A LAWYER FOCUSES ON INDIVIDUAL INTERESTS
If insufficient attention is paid to the specific interests of each party as an individual, there is a risk of reaching a settlement that is either unbalanced or simply not feasible in practice.
However, if each party were to obtain specialist advice from the lawyer of his or her choice, this can be avoided and all parties can be assured of making a well-considered decision, in which respect they can be certain that all possible options were carefully explored and investigated.
This gives the client the peace of mind he or she needs in a situation like this, facilitating a calm and serene mediation process while safeguarding the relationship of trust between both ex-partners.
A mediator focuses on common interests, while a lawyer focuses on individual interests.
Based on its vast expertise in this field, Keyser advocaten offers specialised advice to persons who seek information for themselves in order to optimise the mediation process.
‘When we are engaged by a client, the process is initiated with an extensive introductory meeting. This is a crucial first step towards the development of the relationship of trust that is so important between a lawyer and a client.
The next step is to arrive at a proper assessment of the client’s situation. How are the assets structured? Is there a financial imbalance between the two partners? What is important to the client?
Once the client’s wishes have become clear, the most important liabilities are discussed with the client and taken into account in the further mediation process.
Special attention is paid to time, for example. What are the consequences of a long and extensive mediation process? Is this potentially disadvantageous for the client from the perspective of property law? What impact does it have on discussions concerning alimony and child support, for example?
The client is also advised on the possible outcome of court proceedings so that he or she can consider the outcome of the mediation process based on the potential outcome in a court of law.
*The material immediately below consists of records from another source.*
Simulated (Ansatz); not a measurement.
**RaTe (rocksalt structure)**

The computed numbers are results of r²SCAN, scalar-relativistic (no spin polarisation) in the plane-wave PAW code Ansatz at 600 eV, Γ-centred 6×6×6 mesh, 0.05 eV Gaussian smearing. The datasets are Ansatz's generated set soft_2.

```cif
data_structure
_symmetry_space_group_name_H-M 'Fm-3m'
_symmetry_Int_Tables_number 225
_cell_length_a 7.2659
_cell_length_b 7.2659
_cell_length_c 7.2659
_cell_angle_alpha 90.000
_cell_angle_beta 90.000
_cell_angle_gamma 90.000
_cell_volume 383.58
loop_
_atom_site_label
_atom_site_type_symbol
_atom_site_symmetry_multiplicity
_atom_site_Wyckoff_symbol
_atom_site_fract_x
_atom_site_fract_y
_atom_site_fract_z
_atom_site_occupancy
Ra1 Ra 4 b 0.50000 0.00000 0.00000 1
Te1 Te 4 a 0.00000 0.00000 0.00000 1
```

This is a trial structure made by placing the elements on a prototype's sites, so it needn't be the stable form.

In conclusion, we can place our practical experience at the disposal of our clients to advise them on the practical obstacles of certain schemes and any pitfalls they may encounter in respect of these.
These pitfalls usually concern problems that we frequently see recurring, such as a discussion on extraordinary expenses, a bank account for the children, issues in relation to residence permits, and so on.
At the end of the mediation process, we will study the settlement agreement in detail to ensure that our client’s interests are safeguarded. to the greatest possible extent.’